There is no doubt that West Bengal Chief Minister Mamata Banerjee has a thing for culture and heritage. Even so, most observers were startled by her plan to move the state secretariat and the chief minister's office out of iconic Writers' Building in the heart of Kolkata, and find new housing for them across the river in Howrah. In the meantime, Writers' Building is to be renovated, possibly for the first time since Independence. Naturally, given the dysfunctional politics of West Bengal, the opposition Communist Party of India (Marxist) has sought to delay this move, demanding a white paper, and plaintively asking "where will people be accommodated?" However, by all accounts, the move will go ahead.

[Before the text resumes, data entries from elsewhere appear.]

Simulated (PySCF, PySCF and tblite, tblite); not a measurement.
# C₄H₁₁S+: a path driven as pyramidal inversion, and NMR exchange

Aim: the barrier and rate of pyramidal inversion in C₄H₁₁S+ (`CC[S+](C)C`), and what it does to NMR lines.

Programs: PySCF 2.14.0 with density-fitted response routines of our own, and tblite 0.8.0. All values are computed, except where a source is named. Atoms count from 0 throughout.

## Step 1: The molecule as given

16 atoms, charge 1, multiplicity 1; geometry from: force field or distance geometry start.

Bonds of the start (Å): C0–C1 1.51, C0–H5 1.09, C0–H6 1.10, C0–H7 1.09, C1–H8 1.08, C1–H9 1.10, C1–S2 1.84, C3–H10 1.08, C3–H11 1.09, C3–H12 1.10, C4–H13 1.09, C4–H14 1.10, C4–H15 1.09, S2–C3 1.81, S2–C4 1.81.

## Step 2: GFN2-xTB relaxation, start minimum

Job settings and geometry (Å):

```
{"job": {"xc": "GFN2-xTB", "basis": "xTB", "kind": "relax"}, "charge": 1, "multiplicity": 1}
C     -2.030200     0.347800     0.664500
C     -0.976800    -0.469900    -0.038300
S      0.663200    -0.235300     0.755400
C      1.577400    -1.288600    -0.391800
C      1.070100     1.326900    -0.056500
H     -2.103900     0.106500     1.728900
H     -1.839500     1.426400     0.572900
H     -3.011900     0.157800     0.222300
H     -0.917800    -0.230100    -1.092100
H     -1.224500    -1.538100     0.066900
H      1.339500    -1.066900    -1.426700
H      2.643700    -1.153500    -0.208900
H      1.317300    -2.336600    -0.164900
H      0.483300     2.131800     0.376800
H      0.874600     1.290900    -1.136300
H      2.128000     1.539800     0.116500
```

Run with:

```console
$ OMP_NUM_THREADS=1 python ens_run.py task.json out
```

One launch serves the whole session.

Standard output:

There is no doubt that Writers' Building, like much of central Kolkata, is in dire need of repair, renovation and restoration. The building - the first home of the Indian civil servant, set up in the eighteenth century as a training ground and office for junior clerks of the East India Company, colloquially called "writers" - became the centre of administration in the 1880s, and acquired its familiar façade, a blend of Victorian Gothic and the neoclassical fussiness typical of imperial Calcutta at that time. Like many other buildings of the historic heart of the Raj's first city, however, the years since Independence have not been kind. It now contains many more people than it was designed for, and certainly many more files and much more furniture - perhaps stressing out load-bearing walls. The danger of poor repair to century-old buildings was brought home strongly to Kolkatans when the top floors of equally iconic Queen's Mansions in Park Street went up in flames, caused by faulty, haphazard wiring. However, most of these heritage buildings have disputed or unknown ownership; others suffer from rent control, and the inability of owners to raise enough money against their revenues to repair the structures. If Ms Banerjee recognises that Writers' is in trouble, she should also allow rental and property regulations to be altered so the rest of historic Kolkata can be saved.
Critics of Ms Banerjee will easily detect in this project a touch of the grandiosity that led her to declare that, under her, Kolkata would become a second London - and has caused such oddities to be visited on the city as Rabindrasangeet at traffic lights. And, like her plan to repaint the city blue to ensure that the hated red of the Left Front is no longer associated with it, there is also the distinct desire to wipe out signs of the previous administrations of West Bengal, which added various blocks to Writers' Building over the past decades. Declaring that change would happen has never been Ms Banerjee's problem; getting it to happen has. It remains to be seen whether the building can, in fact, be repaired and renovated within the budgeted time - six months - and at the budgeted cost - '250 crore. And, of course, it is widely expected that Ms Banerjee will seize the opportunity to repaint the building, too, as she has with so many others, a shade of blue that she chose herself, reportedly after several meetings.
Nevertheless, Ms Banerjee's intention at least should be applauded. Free India's governments have been too cavalier with the beautiful buildings that they inherited from the Raj. Even in pampered New Delhi, the sandstone of the imperial-era complexes along Rajpath have begun to erode. Meanwhile, the additions to the area have mainly been ghastly Stalinist monoliths that ruin the vista. If Writers' Building can in fact be renovated, then that will be an example for the rest of India - and West Bengal has provided few enough of those in the past decades. Now, if only Ms Banerjee could reform the administration as well as repair its home.